Now to get to work and play!

Sunday, April 13, 2008

Journal Quilts

The British Quilt Guild has challenged it's members to make journal quilts and this project is being run by Hilary Gooding, a member of the Tri-This group which also has me and Rosie Francis in it. Rosie and I decided that we would follow along and make the quilts too. The specs differ from other JQ's in that the size is to be 12"x12". A friend of mine here in Montreal was also interested so Pamela Chasen has joined the group. At the moment we have no plans to exhibit other than Hilary who will show hers with the CQBG.

So here are mine for the year so far:

January fields

Barn with yellow roof

Cambodian calm

More Taiwan

There are a few more things I should add about Taiwan. And some pictures.

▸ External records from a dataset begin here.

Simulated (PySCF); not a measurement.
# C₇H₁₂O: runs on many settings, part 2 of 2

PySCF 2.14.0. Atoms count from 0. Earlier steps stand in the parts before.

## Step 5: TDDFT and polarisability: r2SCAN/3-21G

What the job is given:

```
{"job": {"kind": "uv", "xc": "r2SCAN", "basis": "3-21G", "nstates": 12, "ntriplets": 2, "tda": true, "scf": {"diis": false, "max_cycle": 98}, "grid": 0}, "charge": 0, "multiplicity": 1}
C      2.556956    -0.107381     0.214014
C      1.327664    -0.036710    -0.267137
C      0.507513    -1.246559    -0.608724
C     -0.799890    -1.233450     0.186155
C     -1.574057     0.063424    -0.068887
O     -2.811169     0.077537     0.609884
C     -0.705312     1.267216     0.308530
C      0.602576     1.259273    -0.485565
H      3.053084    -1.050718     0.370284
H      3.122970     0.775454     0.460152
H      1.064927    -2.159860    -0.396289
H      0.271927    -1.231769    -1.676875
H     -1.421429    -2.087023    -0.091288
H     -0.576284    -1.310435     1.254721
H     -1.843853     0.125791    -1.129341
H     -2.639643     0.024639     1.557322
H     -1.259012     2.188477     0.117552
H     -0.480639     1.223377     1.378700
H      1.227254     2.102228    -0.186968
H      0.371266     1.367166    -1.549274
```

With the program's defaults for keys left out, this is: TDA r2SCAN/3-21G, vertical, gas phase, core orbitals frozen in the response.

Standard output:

Taiwan is a great place to visit. The people are friendly, and we never once worried about pickpockets, getting mugged - nothing. It's clean, has the best subway system we've ever seen, great scenery and public parks. And lots of great places to eat. Here is some scenery along the east coast - it beats the Pacific Hwy in California by a long shot.

and because I forgot - here is a taste of what I saw up in Taipei 101.

Friday, April 4, 2008

Last day in Taiwan

We took the train north to Ruifang where we then caught the Pingxi branch rail line. This line stops at a number of places and you can hop on and off as you wish. Our first stop was Shifen and we walked through the village to the park with the waterfall. To get there we crossed two suspension bridges and then arrived at the "Niagara of Taiwan" as it is advertised. Very impressive.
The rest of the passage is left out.